I'm not interested in what Stanley Armour might have thought. There's no evidence he ever set eyes on the kenyan student, other than the myth of ‘Dreams’ - and that silly photograph that appears to have been taken on a Dock, does nothing to place them together anytime, anywhere.
Stop being a drama queen. You clearly ignored the comments I posted and what I was originally responding too, and you brought up a bunch irrelevant nonsense on your own.
Stanley Armour isn't standing behind any Union Workers, they are in the back row, the coloured men are a Captain, an Officer and THREE CREW IN FRONT.

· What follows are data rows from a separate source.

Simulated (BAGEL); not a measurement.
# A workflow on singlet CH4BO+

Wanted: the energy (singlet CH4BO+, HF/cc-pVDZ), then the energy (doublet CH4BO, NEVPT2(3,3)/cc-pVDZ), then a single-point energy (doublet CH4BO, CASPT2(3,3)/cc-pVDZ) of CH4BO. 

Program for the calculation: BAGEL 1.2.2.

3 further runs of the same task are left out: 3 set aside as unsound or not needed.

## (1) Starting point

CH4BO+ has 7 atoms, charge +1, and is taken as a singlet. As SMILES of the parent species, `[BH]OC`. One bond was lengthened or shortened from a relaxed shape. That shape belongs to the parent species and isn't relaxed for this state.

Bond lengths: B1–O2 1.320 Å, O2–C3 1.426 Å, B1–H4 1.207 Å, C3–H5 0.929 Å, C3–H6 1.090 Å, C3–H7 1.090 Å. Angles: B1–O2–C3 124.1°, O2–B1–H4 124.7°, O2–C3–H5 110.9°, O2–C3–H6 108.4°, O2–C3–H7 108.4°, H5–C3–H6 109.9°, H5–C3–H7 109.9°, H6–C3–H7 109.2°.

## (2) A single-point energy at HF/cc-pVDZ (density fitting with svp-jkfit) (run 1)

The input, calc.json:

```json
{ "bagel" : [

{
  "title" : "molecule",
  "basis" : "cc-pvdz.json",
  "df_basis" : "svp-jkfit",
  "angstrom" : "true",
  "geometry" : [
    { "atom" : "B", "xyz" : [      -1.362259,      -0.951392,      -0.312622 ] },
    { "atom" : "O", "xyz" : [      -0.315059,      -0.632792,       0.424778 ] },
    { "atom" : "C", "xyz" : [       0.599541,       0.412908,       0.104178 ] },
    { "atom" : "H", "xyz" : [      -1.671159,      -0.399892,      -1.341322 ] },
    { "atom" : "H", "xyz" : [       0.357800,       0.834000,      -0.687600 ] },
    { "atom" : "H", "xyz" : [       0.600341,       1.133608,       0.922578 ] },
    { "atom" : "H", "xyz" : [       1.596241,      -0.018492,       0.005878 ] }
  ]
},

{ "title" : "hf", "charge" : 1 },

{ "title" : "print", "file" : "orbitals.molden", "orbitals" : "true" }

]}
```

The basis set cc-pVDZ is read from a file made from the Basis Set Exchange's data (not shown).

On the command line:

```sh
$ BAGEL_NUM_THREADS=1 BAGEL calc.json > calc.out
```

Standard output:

It doesn't matter. You're trying to arguing irrelevant minutia. Again, the issue I'm addressing is whether the Dunhams felt like there was a stigma involved in any such associations. This picture shows there wasn't.
Who said anything about stigma?
x, who brought it up in posts No. 121 and 176. That's what I've been responding to, before you blundered into the converstaion.
The only stigma anyone might have felt from being called a NEGRO was the man who appears insisted on being classified as AFRICAN.
There's no evidence that Barack Sr. insisted on any such thing.
I'm not interested in what Stanley Armour might have thought. There's no evidence he ever set eyes on the kenyan student, other than the myth of Dreams - and that silly photograph that appears to have been taken on a Dock, does nothing to place them together anytime, anywhere.
And again, it doesn't matter if he set eyes on "the kenyan." The issue was whether the Dunhams would have listed Barack Sr. as African to avoid a stigma, and CLEARLY, from that picture, Stanley Armour Dunham is not concerned about any stigma from associating with anyone.